More than half (62%) of New Zealanders say they trust government organisations with their personal data, however this is a 9% drop since 2014.
Despite the drop, two thirds are comfortable sharing their personal information with a government agency to access a specific service.
66% of respondents are confident about use, storage, and security when sharing personal information with government agencies.
Those in the Wellington/Wairarapa region showed less concern with government agencies sharing their personal information.
Fewer Kiwis (32%) trust companies with their personal data, however 58% say they would share their personal information online as part of a transaction like a retail purchase.
Much of the uncertainty stems from a lack of confidence about the use, storage, and security of their information when making online purchases – 51% were not confident about these areas.
Respondents were also quizzed about their familiarity with the Privacy Commission and the Privacy Act.

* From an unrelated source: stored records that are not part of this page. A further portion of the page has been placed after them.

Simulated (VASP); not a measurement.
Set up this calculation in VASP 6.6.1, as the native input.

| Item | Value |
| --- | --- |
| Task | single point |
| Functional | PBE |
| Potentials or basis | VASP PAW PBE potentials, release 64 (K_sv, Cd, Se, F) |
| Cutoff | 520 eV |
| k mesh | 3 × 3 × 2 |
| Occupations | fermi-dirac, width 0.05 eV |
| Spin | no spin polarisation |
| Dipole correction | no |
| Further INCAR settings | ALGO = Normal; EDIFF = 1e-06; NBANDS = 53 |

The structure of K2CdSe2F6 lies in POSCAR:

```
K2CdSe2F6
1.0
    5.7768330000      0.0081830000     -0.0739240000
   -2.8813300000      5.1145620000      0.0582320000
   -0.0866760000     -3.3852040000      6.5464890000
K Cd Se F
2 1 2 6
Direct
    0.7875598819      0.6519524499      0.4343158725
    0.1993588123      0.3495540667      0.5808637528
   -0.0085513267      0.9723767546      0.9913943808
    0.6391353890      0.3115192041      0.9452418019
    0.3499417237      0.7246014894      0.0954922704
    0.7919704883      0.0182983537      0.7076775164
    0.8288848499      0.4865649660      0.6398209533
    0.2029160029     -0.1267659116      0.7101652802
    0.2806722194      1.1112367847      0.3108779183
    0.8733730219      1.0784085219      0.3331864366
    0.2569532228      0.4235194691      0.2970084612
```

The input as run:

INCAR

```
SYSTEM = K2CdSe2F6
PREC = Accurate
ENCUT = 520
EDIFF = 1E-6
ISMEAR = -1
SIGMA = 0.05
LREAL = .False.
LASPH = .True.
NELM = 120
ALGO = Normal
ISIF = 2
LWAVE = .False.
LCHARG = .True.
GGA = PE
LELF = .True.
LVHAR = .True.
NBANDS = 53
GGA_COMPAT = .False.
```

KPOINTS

78% said they were aware of the Privacy Commissioner, and 86% were aware of the Privacy Act – although the research admits that the increase in awareness may be related to the recent Facebook data breach and media exposure to the Commission.
Those with higher household incomes ($100,000+) were more likely to be aware of the Commission (87%) and the Act (91%).
The survey also highlighted respondents’ concerns about children sharing information on the internet, the use of drones in residential areas, and the overall security of personal information on the internet.
The survey obtained responses from 600 people by telephone, as well as from 1000 people through an online survey.